The Way of the Gun (8-Sep-2000)|
Director: Christopher McQuarrie
Writer: Christopher McQuarrie
Producer: Kenneth Kokin
Keywords: Crime, Kidnapping, Mexico
Review by Striker5 (posted on 14-Aug-2007)
The Way of the Gun is a brutal and psychologically complex crime drama centering on the kidnapping of a woman who is the surrogate mother for an organized crime figure. The film is notable in that it is the directorial debut of Christopher McQuarrie, the Oscar winning writer of The Usual Suspects.

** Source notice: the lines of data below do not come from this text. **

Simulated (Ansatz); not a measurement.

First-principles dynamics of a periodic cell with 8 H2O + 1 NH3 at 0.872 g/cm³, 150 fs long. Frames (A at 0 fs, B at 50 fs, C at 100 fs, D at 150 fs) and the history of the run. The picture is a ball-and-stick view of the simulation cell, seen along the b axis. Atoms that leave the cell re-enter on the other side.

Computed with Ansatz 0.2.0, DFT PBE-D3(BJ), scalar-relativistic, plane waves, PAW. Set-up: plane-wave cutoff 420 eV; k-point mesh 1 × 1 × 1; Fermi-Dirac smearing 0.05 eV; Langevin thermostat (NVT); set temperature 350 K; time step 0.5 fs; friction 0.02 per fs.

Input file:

The plot focuses on two criminals (Benicio del Toro and Ryan Phillipe) who plan and execute the kidnapping of a young woman (Juliette Lewis) who is the surrogate mother of a wealthy couple. After the kidnapping, it is revealed that "father" is a powerful organized crime boss, Chidduck (Scott Wilson). Chidduck enlists the help of his fixer and friend Sarno (James Caan) and his security detail (Taye Diggs and Nicky Katt) to eliminate the kidnappers and rescue the mother.
The narrative of the movie focuses on the growing relationship between del Toro, Phillipe and Lewis, the shifting alliances of Wilson, Caan, and Diggs and issues of family, loyalty, and friendship.
The film is full of good performances, notably del Toro and Caan. The screenplay is very smart and that is the film's only serious failing. There is a lot going on and the subtleties of the different characters and the plot twists are a lot to grasp, even for a perceptive viewer. Upon watching the commentary, McQuarrie would make observations on different points in the movie that I would never have picked up on and were still vague, even after listening to the directors explanation.
The action and violence are first rate. McQuarrie's brother is a Navy SEAL and was brought in as a technical adviser (commentary). This film is especially praised by the military and law enforcement for its realistic depiction of shooting and close quarters battle tactics.
According to the commentary, there is also a personal subtext wherein McQuarrie is mocking Hollywood thriller/action movies. This is apparently driven by his disgruntlement at being typed as a writer of crime dramas, due to the success of The Usual Suspects. As noted, only a preternaturally gifted viewer would ever pick up on this.
The film also features a foul-mouthed Sarah Silverman for a brief, but immensely satisfying opening scene.